So I found myself in a infinite loop while trying to do some probability. If A and B are independent, calculating P(A ∩ B) is as simple as P(A)P(B). However, how do I calculate P(A ∩ B) if they are dependent? I know P(A∣B)⋅P(B)=P(A∩B).
example: Charlie and Doug take turns rolling two dice, Charlie goes first. If Charlie rolls a sum of 6 before Doug rolls a sum of 7, Charlie wins. What is the probability Charlie wins.
Solution attempt:
P(Charlie wins) = P(Charlie rolls 6, 1st turn) + P(Charlie rolls 6 | Charlie and Doug don't win previous rounds)

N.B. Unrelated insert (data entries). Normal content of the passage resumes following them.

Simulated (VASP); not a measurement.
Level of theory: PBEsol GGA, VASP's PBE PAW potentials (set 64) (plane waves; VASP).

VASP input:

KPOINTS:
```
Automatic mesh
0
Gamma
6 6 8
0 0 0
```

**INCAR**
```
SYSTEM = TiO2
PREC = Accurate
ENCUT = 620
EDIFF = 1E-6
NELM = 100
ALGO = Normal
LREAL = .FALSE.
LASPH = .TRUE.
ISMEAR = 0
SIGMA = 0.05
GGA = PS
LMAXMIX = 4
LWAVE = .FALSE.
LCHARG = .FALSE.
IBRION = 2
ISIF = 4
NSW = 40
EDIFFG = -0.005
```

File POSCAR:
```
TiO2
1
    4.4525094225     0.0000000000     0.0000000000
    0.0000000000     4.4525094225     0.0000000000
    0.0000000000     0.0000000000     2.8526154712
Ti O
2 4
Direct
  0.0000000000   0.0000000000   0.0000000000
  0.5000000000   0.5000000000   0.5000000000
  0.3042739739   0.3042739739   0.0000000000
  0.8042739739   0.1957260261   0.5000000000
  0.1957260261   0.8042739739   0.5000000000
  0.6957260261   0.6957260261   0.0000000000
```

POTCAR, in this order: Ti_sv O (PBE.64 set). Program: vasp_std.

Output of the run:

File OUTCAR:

= 5/36 + P(Charlie rolls 6 ∩ Charlie and Doug don't win previous rounds)*P(Charlie and Doug don't win previous rounds)
= 5/36 + P(Charlie rolls 6 ∩ Charlie and Doug don't win previous rounds)*P(Charlie doesn't win previous)P(Doug doesn't win previous)
= 5/36 + P(Charlie rolls 6 ∩ Charlie and Doug don't win previous rounds)(31/36)*(30/36)
Now this is where I'm stuck, as I don't know how to calculate P(Charlie rolls 6 ∩ Charlie and Doug don't win previous rounds). Can anyone give me some pointers?
Let $p$ be the required probability that Charlie wins the game. Charlie can win in two ways, fast or slow: (i) Fast: Charlie wins immediately, probability $\frac{5}{36}$; (ii) Slow: Charlie doesn't win immediately, neither does Doug on his first try, but Charlie ultimately wins, probability $\left(\frac{31}{36}\cdot \frac{30}{36}\right)p$. Thus $$p=\frac{5}{36}+\left(\frac{31}{36}\cdot\frac{30}{36}\right)p.$$ Solve for this linear equation for $p$.
Remark: Without explicitly saying so, we have used conditional probability. The probability that Charlie (ultimately) wins given that neither player wins on his first try is just $p$.
We can instead use your general strategy. The probability that Charlie wins on his first try is $\frac{5}{36}$. The probability that Charlie wins on his second try is $\left(\frac{31}{36}\cdot\frac{30}{36}\right)\frac{5}{36}$. The probability Charlie wins on his third try is $\left(\frac{31}{36}\cdot\frac{30}{36}\right)^2\frac{5}{36}$. And so on. For the probability Charlie wins, we add up the infinite geometric series with first term $\frac{5}{36}$ and common ratio $\frac{31}{36}\cdot\frac{30}{36}$. We can find the sum using the ordinary formula for the sum of an infinite geometric series.